Although China’s IFE market enters the competition relatively late, it has the advantage of being new to market and utilizes many of the new technological developments and advancements that have occurred in recent years compared to some systems that are still tied to legacy architecture and hardware. With the high proportion of newly purchased aircraft that are to be rolled out in the next five years, this advantage provides a broad space for the advanced technologies and new systems that will be introduced by China’s IFE market. Furthermore, Chinese airlines perceive IFE equipment as an investment that will produce a compound yield. The anticipation is to not only utilize IFE to attract passengers and make them comfortable en route, but also introduce new business models from the highly successful, ground-based Chinese consumer market, to make new profit growth points.

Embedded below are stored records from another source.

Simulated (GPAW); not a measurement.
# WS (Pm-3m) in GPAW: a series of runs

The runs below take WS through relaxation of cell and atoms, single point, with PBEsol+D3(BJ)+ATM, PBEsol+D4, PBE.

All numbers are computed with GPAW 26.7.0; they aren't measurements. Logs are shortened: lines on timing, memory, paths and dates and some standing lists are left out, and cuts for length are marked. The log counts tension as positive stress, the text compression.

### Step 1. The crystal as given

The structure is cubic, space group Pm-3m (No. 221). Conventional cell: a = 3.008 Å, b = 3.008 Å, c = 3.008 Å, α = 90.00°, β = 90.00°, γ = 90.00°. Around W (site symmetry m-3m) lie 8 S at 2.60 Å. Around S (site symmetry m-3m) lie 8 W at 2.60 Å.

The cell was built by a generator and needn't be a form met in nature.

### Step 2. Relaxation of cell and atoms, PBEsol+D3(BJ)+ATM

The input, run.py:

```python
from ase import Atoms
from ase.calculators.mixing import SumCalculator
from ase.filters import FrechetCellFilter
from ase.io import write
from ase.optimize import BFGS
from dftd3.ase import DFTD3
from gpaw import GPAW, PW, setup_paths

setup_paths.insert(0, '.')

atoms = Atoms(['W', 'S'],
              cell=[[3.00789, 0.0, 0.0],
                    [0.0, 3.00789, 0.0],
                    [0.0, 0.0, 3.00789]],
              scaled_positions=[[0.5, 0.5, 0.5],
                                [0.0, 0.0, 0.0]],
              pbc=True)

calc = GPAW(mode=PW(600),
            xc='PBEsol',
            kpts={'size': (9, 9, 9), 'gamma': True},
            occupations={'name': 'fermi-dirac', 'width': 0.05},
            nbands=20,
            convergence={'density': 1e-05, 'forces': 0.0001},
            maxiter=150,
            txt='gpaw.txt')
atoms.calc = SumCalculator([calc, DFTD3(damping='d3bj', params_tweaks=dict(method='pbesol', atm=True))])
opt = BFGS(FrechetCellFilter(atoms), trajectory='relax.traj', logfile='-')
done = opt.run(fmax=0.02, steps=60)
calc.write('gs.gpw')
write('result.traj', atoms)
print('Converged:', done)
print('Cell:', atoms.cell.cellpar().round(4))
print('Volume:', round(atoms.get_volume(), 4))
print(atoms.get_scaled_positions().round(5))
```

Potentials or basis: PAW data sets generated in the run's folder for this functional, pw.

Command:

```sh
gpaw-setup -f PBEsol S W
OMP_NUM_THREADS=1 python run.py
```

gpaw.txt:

For the last few years, portable consumer electronic products have prevailed. A high percentage of passengers bring numerous PEDs on-board, such as, smart phones, iPhones, tablets, and iPads – just to mention a few. China’s mobile communication and wireless network market is the largest in the world, and individual users expect to get information and entertainment by their portable electronic devices. Therefore, with passengers’ active demands and Chinese airlines’ evolving expectations, there is a rapid shift from traditional IFE to new IFE centering on mobile communication and wireless networks, i.e. IFEC (IFE & Connectivity) where passengers will not only log onto the on-board media server via a cabin wireless LAN to get their entertainment and information service, but also enjoy mobile communication and Internet service via satellite or air-to-ground broadband communications.

Today’s Chinese airlines are being driven by the new ground-based technologies to transform their onboard service to meet their passengers’ needs and expectations. Currently, most of the services are one-directional, such as, providing pre-set video programs that are not selectable. However, with the introduction of mobile communication and wireless networks into the cabin, airlines will start to provide personalized and customized services giving more freedom to their passengers. Firstly, passengers can freely select traditional entertainment, gaming and information services using their personal electronic devices. Meanwhile, Chinese airlines plan to introduce new services, drawing on the experiences especially from the mature services of the consumer market such as electronic commerce and social networking. For example, they will use TAOBAO, which competes with ebay, and SINA WEIBO which is considered ‘China’s Twitter’. Directed by those new services, new business models are beginning to take form… Additionally, airlines can merge the ground and in-air service to promote other innovative business models, such as, all-in-one customized service for VIP passengers. Additionally, working with advertising companies the airlines can develop personalized advertisements that can be pushed at specific passenger demographics.